Many financial managers experience challenges on a daily basis. They possess crucial information that can heavily impact business strategy, but are often unable to contribute to researching the results. Since traditional reporting methods are so time-consuming, they often just forward the information, rather than analyse and discuss it. The right BI tools can change this situation.
Don’t wait for information
Business analytics programmes play a major role in freeing up financial directors, because they make large amounts of data transparent, quickly and simply.
In a previous article we looked at the difference between business analytics and the traditional style of reporting. Whereas traditional reports often concern research questions developed by IT, business analytics systems offer a ‘DIY’ analysis of the data with a single mouse click. This allows large amounts of data to be easily translated to organisation-wide, real-time KPIs and trends displayed in orderly dashboards.
These KPIs offer insight into activities and processes which can be improved, leading to increased speed, efficiency, accuracy and, of course, higher profits. In short, it’s the information that upper management needs to be able to run the company efficiently.
A major step
In comparison to traditional reporting, this represents a major step forward for financial professionals. Insight is related to what’s happening now, not at the time the database was consulted. This leads to vastly improved decision-making processes. Trends can be recognised earlier to support positive changes and tackle negative ones.
Two ways of saving time
BI tools help financial managers save time in two ways. Firstly, the required information is available immediately. No more waiting for the IT department to process a request. Secondly, they can collect much of the information their colleagues require themselves. This means no excess report requests to work through. Essentially, the financial department no longer has to provide the rest of the organisation with information. As an added bonus, everyone has access to the same information.

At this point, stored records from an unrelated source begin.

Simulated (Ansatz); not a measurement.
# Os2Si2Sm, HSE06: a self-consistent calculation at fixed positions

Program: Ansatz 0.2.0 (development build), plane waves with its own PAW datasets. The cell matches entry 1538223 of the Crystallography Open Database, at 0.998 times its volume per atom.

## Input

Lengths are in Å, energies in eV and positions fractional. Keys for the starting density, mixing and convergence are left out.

From accountant to analyst
The time saved can instead be used to analyse and evaluate results. It enables financial professionals to actively advise the management team on matters such as adjusting the strategy or improving business processes.
The availability of real-time financial figures in a single overview, enables financial directors to constantly monitor the organisation. Management easily assesses the cash flow, liquidity, turnover, profit, return and equity capital at any given moment. They have direct insight into outstanding payables and receivables of all business units. Discussions can always be substantiated with current total turnover, costs and profit figures, with the option to zoom in to the transaction level to discover specific causes.
With the right BI tools, gathering sales-related information is also extremely simple. It’s possible to quickly see who’s purchasing what, where and when. Sales volumes per account manager, and their share compared to the total margin, are always just one click away. Gain insight into what a seemingly successful (high volume) product actually adds to the profit. And what would happen if certain products were to be removed from your product range.
With such insights, financial directors can be effectively involved in subsequent discussions. What product lines need stronger marketing, and where? How can we optimise our stock to increase our working capital? How can we tackle projects that don’t generate sufficient revenue? Which customers have problems with payments and why? And what can we do about it?
Financial expertise as the basis of the business strategy
The information behind these events and trends is easily accessible and available for anyone involved, meaning financial experts in the company become both controllers and strategists. If administrative tasks are reduced, they can far better focus their expertise on optimising the company.